Africa has so far been a destination for most international investors because of its natural resources and high return on investment prospect regardless of the challenges facing the continent. Investing in Africa differ based on the region as Each region has its peculiarities, although majority of these regions are known for their extensive crude oil reserves.
Over the past 3 years, Africa’s economy has been dwindling, mainly due to drop in tradition revenues, resulting in deep and painful budget cuts. Some governments went as far as currency devaluation and adoption of hawkish monetary policies all as a result of a significant drop in traditional revenues, says RMB Africa analyst and co-author of Where to Invest in Africa 2018 Celeste Fauconnier.
Where to Invest in Africa 2018 includes 191 jurisdictions around the world, measuring Africa’s performance in relation to other countries groupings. However, the seventh edition of where to Invest in Africa, one of the most important findings by Rand Merchant Bank’s (RMB) notes that the African continent could find itself hovering on the brink of disaster if it does not diversify its economy but continues to depend on its current economic fundamentals (oil).

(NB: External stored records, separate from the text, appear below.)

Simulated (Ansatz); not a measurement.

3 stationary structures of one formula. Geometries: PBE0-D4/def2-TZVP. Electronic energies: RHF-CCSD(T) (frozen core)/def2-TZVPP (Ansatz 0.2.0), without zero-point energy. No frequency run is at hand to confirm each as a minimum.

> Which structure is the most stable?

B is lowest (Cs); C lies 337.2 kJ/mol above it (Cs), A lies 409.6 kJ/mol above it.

This report illustrates how subdued levels of economic activity have diluted several scores on the index when compared to last year, and how this economic activity resulted in some interesting movements within the Top 10. With the theme “Money Talks” the report “follows the money” on the African continent, focusing on the main sources of dollar revenues in Africa which allows it to measure the most important income generators and identify investment opportunities.
South Africa bows to Egypt, Nigeria not much of a deal
For 3 consecutive years South Africa has been the most popular destination to invest in Africa. Mainly because of its raw materials and mining; the country is the largest producer of gold, platinum and chromium in the world, its currency, equity and capital markets which are still cut above other African countries.
However, there is an exemption this year as South Africa stepped down for Egypt to take its place as the country with the largest investment opportunity. This was possible because of Egypt’s superior economic activity score and South Africa’s sluggish growth rate which have deteriorated markedly over the past seven years.
Morocco retained its third position for 3 consecutive years having benefitted from “Arab Spring” which began in 2010. Despite Ethiopia’s dogged socio-political instability, it was able to displace Ghana and take the fourth spot. This was made possible mostly because of its rapid economic growth after Ethiopia took over from Kenya as the largest economy in East Africa.
Ghana’s slight drop to fifth position was mostly due to perceptions of worsening corruption and weaker economic freedom. Still balancing at top 10 is Kenya in sixth position, investors are still attracted by Kenya’s diverse economic structure, pro-market policies and brisk consumer spending growth.
A host of business-friendly reforms aimed at rooting out corruption and steady economic growth helped Tanzania climb by two places to number seven. Having taken a two-year break Rwanda is back on the top 10 chart at the eight position. Considering it is one of the fastest reforming economies in the world, with high real growth rates and its continuing attempt to diversify its economy.
Making great strides in advancing political transition while an improving business climate through structural reforms, greater security and social stability Tunisia made it to number 9. Cote d’Ivoire slipped two places to take up the tenth position. Although its business environment scoring is still relatively low, its government has made significant strides in inviting investment into the country leading to a strong increase in foreign direct investment over the years resulting in one of the fastest growing economies in Africa.
Unfortunately, for the first time Nigeria does not make the cut amongst the top 10, this is largely because of recession and its short-term investment appeal. Botswana, Mauritius and Namibia are widely rated as investment grade economies, but they do not feature in the Top 10 mostly because of their relatively small size markets – market size has been a key consideration in the report’s methodology.
Uganda on the other hand, is steadily closing in on the Top 10 though its market activity is likely to remain subdued after a tumultuous 2016 marred by election-related uncertainty, a debilitating drought and high commercial lending rates.